For two days the female cardinal has sat on the bough outside the window where I write, with her back turned towards me. She reminds me of my cat who, when displeased (usually by the absence of food in her bowl) makes an art of shunning. I see her substantial backside until I relent – which never takes long.
Truth is, I’ve been preoccupied by the larger two-footed creatures in my life and neglected to fill the feeder for more than a week. Snow has arrived. The bird baths are frozen, seed from the grasses in short supply.
The cardinals nest in the privet below the feeder each spring. Her suede and russet flanks, her little tuft of berry red at the tip of her head, are as eloquent a posture of disappointment as any I’ve been subjected to.
Finally in a fit of shame, I put on my coat and carry the large plastic bin of sunflower seeds outside. I climb onto the upturned flower pot that doubles as a step ladder, unhook the feeder, and pour a cascade of seed into its cylinder.
Within less than half an hour, I am forgiven in spades by two brilliant males who frolic in and out of the hedge, taking turns tucking into the fresh supply.
I suppose that the arrival of food is always emblematic of a hope fulfilled.
The mother of one of my son’s childhood schoolmates once told me that keeping a quart of ice cream in the freezer gives children a sense of security.
I am well aware these days of all the insecurities that present themselves. Plenty of articles and books analyze the current political landscape far better than I can. But two things should be noted, I think.
The first is that the insecurities many of us are feeling today — on the national political stage, in our cities — are new only to us. Many have lived whole lives, and indeed generations, in the daunting shadow of insecurities and bitter disappointment that most of us have not seen with any awareness worthy of the name.
The second thing to be noted is that history maintains a narrative far more at home in chaos and insecurity than in stability and predictable, orderly progress. That many of us have lived so many years without war, revolt, famine or long-term economic debilitation, is a fluke.
Perspective is everything, which is why birds give us one of nature’s finest lessons. Viewed from a high bough, our lives remain more secure today than did the lives of first century — or for that matter, present-day — Palestinians. To say nothing of the slaves, those who survive in refugee camps, and segments of our own population.
But perspective also gives us the opportunity for self-compassion. We have entered a new time, one that has exposed lots of empty or broken feeders that we’ve neglected to see until now. The anger and disappointment, the finger pointing and figurative acts of shunning should not be surprising. Ice cream won’t fix this. But it is incumbent upon us to be gentle with our new state of being, as we move through the new darkness.

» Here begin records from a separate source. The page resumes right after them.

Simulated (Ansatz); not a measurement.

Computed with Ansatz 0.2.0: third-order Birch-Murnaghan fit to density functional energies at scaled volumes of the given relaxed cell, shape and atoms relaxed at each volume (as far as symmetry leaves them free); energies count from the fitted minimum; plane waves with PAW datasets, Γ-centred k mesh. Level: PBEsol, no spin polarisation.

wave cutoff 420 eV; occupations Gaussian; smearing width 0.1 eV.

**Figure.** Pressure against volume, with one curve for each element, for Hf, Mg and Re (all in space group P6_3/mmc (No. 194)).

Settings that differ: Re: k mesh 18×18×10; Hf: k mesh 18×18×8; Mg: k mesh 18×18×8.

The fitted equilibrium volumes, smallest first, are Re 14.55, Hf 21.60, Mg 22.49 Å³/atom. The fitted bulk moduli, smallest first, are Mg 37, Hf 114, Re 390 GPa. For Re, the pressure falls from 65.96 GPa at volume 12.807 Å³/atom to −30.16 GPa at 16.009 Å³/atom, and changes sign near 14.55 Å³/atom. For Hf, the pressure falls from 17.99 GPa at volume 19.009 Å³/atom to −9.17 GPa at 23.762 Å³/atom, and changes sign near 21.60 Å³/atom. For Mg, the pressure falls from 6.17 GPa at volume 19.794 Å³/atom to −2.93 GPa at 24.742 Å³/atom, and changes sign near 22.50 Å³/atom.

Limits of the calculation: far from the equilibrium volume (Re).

Self-compassion is the basis of our hope. Self-compassion will lead us, sooner or later, out of the trap of reaction and towards constructive new imaginings.
Yesterday, a kind of brokenness was rejected in Alabama’s special election. This week, my city newspaper is running a series exposing the structural racism that we have all ignored. New seeds will come from this, I am certain.
Hope, I learn again from my lovely cardinals, comes softly, and in many ways — not least, when in a dark pass, when my benign neglect, or casual indifference, or silence is jolted into action.